Accordingly, the defendant can be punished for violating both statutes “unless it can be said with certainty that his actions were ‘so closely related in fact as to constitute in substance but a single crime.’ ” Commonwealth v. Jones, supra at 76, quoting Commonwealth v. St. Pierre, 377 Mass. 650, 662-663 (1979). The defendant’s actions were not so related; they were separated in time and by different forms of conduct. Moreover, he had separate intents: on the one hand, to break and enter a building intending to steal therefrom, and on the other hand, to receive from another stolen goods.
The defendant asserts correctly that he could not be convicted -of both larceny and receiving stolen property. It has long been the law in Massachusetts that a person cannot be found guilty of receiving stolen property when he himself stole that property. Commonwealth v. Haskins, 128 Mass. 60, 61 (1880). See Commonwealth v. Corcoran, 69 Mass. App. Ct. 123, 127 n.6 (2007) (same facts cannot lead to conviction of both offenses because “a conviction of receipt of stolen goods requires that the property
3. Collateral estoppel. The defendant disputes the Superior Court motion judge’s finding that he was collaterally estopped from relitigating his motion to suppress evidence seized from his automobile during the July 28, 1998, motor vehicle stop. Although the doctrine of collateral estoppel has its roots in civil proceedings, it also applies to criminal cases. Commonwealth v. Williams, 431 Mass. 71, 74 (2000), citing Commonwealth v. Ellis, 160 Mass. 165, 165 (1893). Collateral estoppel guarantees that “when an issue of ultimate fact has once been determined by a valid and final judgment, that issue cannot again be litigated between the same parties in any future lawsuit.” Commonwealth v. Lopez, 383 Mass. 497, 499 (1981), quoting Ashe v. Swenson, 397 U.S. 436, 443 (1970).

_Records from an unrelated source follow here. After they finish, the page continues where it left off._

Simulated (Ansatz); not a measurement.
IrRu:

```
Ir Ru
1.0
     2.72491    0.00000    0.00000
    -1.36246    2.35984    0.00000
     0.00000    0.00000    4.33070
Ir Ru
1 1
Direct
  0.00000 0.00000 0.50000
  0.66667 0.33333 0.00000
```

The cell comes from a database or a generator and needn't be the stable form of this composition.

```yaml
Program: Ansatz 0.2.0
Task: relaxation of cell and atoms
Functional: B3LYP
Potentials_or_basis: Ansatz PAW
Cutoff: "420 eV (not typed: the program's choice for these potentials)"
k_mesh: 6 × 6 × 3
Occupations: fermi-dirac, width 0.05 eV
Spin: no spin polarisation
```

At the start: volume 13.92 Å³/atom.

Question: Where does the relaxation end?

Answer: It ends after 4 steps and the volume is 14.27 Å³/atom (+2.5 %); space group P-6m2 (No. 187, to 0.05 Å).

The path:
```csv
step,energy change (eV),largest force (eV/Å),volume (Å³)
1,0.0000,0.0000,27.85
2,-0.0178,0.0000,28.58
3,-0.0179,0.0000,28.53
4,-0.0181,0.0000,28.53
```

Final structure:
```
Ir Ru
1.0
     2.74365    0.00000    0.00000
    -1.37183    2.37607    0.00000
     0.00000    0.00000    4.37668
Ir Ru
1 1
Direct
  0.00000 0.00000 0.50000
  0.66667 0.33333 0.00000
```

Five requirements must be met for collateral estoppel to apply in the context of a suppression motion: (1) the issues in the two proceedings must be identical; (2) the party estopped must have had sufficient incentive to litigate the issue fully and vigorously; (3) the party estopped must have been a party to the previous litigation; (4) the applicable law must be identical in both proceedings; and (5) the first proceeding must have resulted in a final judgment on the merits such that the defendant had sufficient incentive
There is no question that the first four Ringuette factors are
The defendant claims that our interpretation of the fifth factor in Ringuette, a final judgment on the merits with sufficient incentive and opportunity to appeal, means that he is not estopped from relitigating his suppression motion. See Commonwealth v. Ringuette, 443 Mass. 1003, 1004 (2004). But the procedural facts in Ringuette distinguish it from this case. In Ringuette, the defendant was charged in two sets of indictments with a variety of offenses related to a series of purse snatchings. Id. at 1003-1004. His motion to suppress statements made to police, brought with respect to the first set of indictments, was denied. Id. at 1004. After the second set of indictments was returned, he again moved to suppress the same statements. Id. The second motion was also denied, on the ground of collateral estoppel. Id. Because the defendant had not yet gone to trial on the first indictments, his only avenue for review of the denial of his first motion would have been to apply to the single justice for leave to appeal the ruling under G. L. c. 278, § 28E, and Mass. R. Grim. R 15 (a) (2), as appearing in 422 Mass. 1501 (1996). Id. We concluded that this possibility was insufficient for collateral estoppel purposes. Id. Therefore, at the time of Ringuette’s second motion, the ruling on the first motion was not final, and collateral estoppel did not apply. Id.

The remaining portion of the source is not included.